If you are looking at these stats because you’re about to start Bar prep, here is the "so what."

  1. Don't Be a Statistic: If you are a first-timer from an ABA school, you have a nearly 70-80% chance of passing. The odds are in your favor. Focus on the work, not the fear.
  2. Respect the MBE: In July 2025, the national mean MBE score rose, but California's mean (1405 adjusted) was still below the national average (1424). You cannot "essay your way" out of a bad MBE performance anymore.
  3. The "Second Read" is Your Safety Net: If your initial score is between 1340 and 1389, California gives your essays a second look by a different set of graders. Many people who pass actually do so on this "second read."
  4. Repeaters Need a New Plan: If you are in the repeater pool, the 12.4% pass rate is a wake-up call. Doing the exact same "big box" bar prep course again usually doesn't work. You likely need a tutor or a specialized program like AdaptiBar or Mary Basick’s essay guides.

The California Bar Exam remains a grueling marathon. But the July 2025 numbers show that while the test is still hard, the "gatekeeper" era of the 1440 score is over. We are in a new era of 50-60% pass rates, which is still tough, but at least the door is a little wider than it used to be.

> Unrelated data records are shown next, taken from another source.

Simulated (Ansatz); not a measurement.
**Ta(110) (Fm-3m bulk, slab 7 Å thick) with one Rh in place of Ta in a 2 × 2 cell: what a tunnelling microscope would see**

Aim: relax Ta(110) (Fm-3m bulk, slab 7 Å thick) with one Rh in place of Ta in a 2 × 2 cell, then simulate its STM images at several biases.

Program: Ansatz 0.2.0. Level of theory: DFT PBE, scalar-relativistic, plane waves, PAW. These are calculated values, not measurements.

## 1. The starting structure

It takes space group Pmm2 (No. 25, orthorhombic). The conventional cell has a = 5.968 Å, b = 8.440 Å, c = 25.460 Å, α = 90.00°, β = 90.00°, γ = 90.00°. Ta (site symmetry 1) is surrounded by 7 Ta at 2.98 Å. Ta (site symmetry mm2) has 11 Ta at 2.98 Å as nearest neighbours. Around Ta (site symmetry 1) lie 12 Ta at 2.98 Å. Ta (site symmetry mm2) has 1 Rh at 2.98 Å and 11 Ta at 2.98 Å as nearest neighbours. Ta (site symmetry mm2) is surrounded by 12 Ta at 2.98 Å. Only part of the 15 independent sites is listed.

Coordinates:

Next Steps for Your Bar Prep:

  • Download the July 2025 General Statistics report from the State Bar of California website to see how your specific law school performed.
  • Review the released essay questions and model answers from the 2025 exams to understand the current grading "rubric" for the 1390 cut score.
  • If you are a repeat taker, prioritize MBE practice questions from the NCBE to ensure your scaled score stays above 1400.